Over the years, my interests and writings have varied from Lebanese post-Cold War art and politics, including theories of witnessing, testimony and critiques of memory culture; Realism and modernism debates in documentary; Contemporary art and value; The intersections of Marxism, psychoanalysis and law.
My doctoral work revolved around art and politics in the context of post-Cold War Lebanon and private reconstruction, reading the formal strategies of certain artists and filmmakers as a form of ideology critique and part of an extended political modernism through their rethinking of the figure of the witness.
I taught Marxist and post-Marxist critiques of contemporary art and my interest in labour and art organizing grew leading to my involvement in a prototype for a Left art protocol project.
I have written about hypochondriasis and modernity, exploring the dialectics of health and illness in the figure of critique that I argue is the hypochondriac. I am drafting a book length manuscript on this question. II am also developing a book-length prose essay titled Capital as a State of Mind’, which develops a lexicon of categories of political economy, read socially and psychoanalytically.

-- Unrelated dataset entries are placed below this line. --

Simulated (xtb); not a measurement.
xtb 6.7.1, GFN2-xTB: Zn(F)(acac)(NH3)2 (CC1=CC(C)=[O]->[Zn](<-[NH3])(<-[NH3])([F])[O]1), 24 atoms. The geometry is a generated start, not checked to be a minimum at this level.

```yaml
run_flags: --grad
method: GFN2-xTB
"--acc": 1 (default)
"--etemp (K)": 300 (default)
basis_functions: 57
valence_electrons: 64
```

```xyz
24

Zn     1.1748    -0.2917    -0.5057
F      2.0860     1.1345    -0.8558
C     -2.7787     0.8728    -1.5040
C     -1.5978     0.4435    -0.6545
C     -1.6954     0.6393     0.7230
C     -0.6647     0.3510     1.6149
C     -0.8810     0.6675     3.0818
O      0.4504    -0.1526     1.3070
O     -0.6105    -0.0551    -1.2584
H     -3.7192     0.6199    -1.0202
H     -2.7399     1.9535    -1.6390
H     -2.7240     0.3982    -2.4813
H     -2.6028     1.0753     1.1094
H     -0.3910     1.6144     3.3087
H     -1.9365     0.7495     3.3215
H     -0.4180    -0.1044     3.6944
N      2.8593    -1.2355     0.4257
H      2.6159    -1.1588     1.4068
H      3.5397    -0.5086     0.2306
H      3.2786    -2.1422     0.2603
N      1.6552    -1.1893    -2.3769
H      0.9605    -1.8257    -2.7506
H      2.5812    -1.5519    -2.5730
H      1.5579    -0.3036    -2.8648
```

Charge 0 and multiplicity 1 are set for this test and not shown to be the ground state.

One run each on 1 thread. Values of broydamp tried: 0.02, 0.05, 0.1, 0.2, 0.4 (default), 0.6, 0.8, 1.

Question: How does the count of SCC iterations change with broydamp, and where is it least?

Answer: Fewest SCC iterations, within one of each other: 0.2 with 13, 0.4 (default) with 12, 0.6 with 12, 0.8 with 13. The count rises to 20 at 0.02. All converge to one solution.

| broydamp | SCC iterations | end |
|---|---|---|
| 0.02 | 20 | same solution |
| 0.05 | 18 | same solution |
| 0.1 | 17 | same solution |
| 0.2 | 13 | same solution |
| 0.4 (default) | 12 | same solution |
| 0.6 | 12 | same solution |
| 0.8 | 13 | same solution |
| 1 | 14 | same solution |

In view of my longstanding interest in critiques of human rights discourse, I began researching the intersections of law and psychoanalysis in their potential for a renewed critique of liberalism and the founding violence of law. And most recently am developing an essay on Palestine, human rights discourse, and Israeli-American exceptionalism.
My first book, Between October in November is forthcoming with Fitzcarraldo Editions (2025).